THE COURT: Overruled.
(State Summation: Tr. 369.)

  The prosecutor attacked Peakes' credibility by pointing out the lack of corroborating evidence to support Peakes' testimony that he owned a house, possessed a bank account, and that he had a relative that he claimed was the reason he had come into New York from New Jersey: [A.D.A.] O'ROURKE: . . . There's no evidence besides the defendant's words about owning a house. They have no burden, but there's no evidence to support —

  [DEFENSE COUNSEL]: Objection.

  THE COURT: Overruled.

 
[A.D.A.] O'ROURKE: — there's no evidence to support these things he said to you. . . .
(State Summation: Tr. 369-70.)
 
[A.D.A.] O'ROURKE: [Peakes] needs to explain a lot of different things to you to try to come across as credible. That's what he needs to do. So he has to explain first why he's in Manhattan, okay? It's Christmas season. I was bringing Christmas presents up to my cousin early in the morning. A cousin, I believe, he's still in touch with. A cousin who could easily have been here.
[DEFENSE COUNSEL]: Objection.
THE COURT: Overruled.
. . .
[A.D.A.] O'ROURKE: [Peakes] gives you all of these explanations. That he's trying to explain all this stuff. Why would I want to do a robbery? I got money. There's no evidence of that.
[DEFENSE COUNSEL]: Objection.
THE COURT: Overruled.
[A.D.A.] O'ROURKE: He has no burden. But wouldn't it be important, couldn't you bring in a bank statement? There's no evidence of that. It's nonsense.
(State Summation: Tr. 377-79.) The prosecutor attempted to undermine the significance of Peakes' sworn testimony:
[A.D.A.] O'ROURKE: [T]he defendant is a convicted felon. What can you do with that? Well, no one is asking anybody to say because somebody is convicted of a crime that they would ever commit another crime. Nobody is asking that. But what does it mean? It means that this person when it's good for him Marvin Peak[e]s is willing to put all of his interests above the rest of a community, above the rest of society. An oath, an affirmation, swearing to tell the truth is not something that's going to put Mr. Peak[e]s on that stand and say well, you know I did target Mrs. Tabone. I saw her alone. I saw her probably going towards Macy's. I figured she had a pocketful of money and that's why I went to take her off. I went to rob her. I never expected the husband to come on, but when he did I had to react to that and you know what? I'm sorry. That's not what happens in every day life. That's what happens on TV. That's what happens in scripts. In movies. I have been doing this for nearly five years —
[DEFENSE COUNSEL]: Objection.
THE COURT: Overruled.
[A.D.A.] O'ROURKE: Never once have I ever seen in any courtroom somebody come and breakdown during cross-examination, during the cross-examination —
[DEFENSE COUNSEL]: Objection.
THE COURT: Overruled.
[A.D.A.] O'ROURKE: — and say, okay, you got me. I actually did rob him. I had the gun. They don't do that and don't expect that.
(State Summation: Tr. 385-87.)

  The prosecutor continued by arguing for the Tabones' credibility: I submit to you, [the Tabones are] honest, careful and they're thoughtful about their testimony and it makes sense.

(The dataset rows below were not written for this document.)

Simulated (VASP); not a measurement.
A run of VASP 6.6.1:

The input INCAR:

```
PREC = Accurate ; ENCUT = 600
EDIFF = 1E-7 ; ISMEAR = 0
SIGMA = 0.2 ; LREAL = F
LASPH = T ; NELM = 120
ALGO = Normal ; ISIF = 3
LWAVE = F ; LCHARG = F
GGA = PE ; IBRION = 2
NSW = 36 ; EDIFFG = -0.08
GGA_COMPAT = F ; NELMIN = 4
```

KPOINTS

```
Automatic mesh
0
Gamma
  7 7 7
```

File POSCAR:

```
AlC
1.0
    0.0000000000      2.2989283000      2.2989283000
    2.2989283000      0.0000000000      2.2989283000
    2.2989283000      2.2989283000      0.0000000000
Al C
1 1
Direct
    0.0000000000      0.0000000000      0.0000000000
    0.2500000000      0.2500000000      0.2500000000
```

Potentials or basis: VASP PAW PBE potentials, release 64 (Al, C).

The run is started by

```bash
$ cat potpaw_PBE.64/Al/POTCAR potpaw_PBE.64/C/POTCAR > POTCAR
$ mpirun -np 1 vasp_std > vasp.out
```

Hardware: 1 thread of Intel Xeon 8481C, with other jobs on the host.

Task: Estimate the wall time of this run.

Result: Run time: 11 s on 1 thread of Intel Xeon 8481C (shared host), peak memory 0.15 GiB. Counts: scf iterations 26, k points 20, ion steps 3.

 (State Summation: Tr. 375.)

 
[A.D.A.] O'ROURKE: [Defendant's case] means that the Tabones are liars. . . . They didn't misunderstand . . . Mr. Tabone worked for the Sanitation Department for 35 years. There's not some clash of cultures. Mr. Tabone is just a hard working regular guy.
[DEFENSE COUNSEL]: Objection.
THE COURT: Overruled.
[A.D.A.] O'ROURKE: And this clash of cultures [the defense goes] into is turning into a gun-point robbery? . . . You just don't get there from the Tabones' testimony.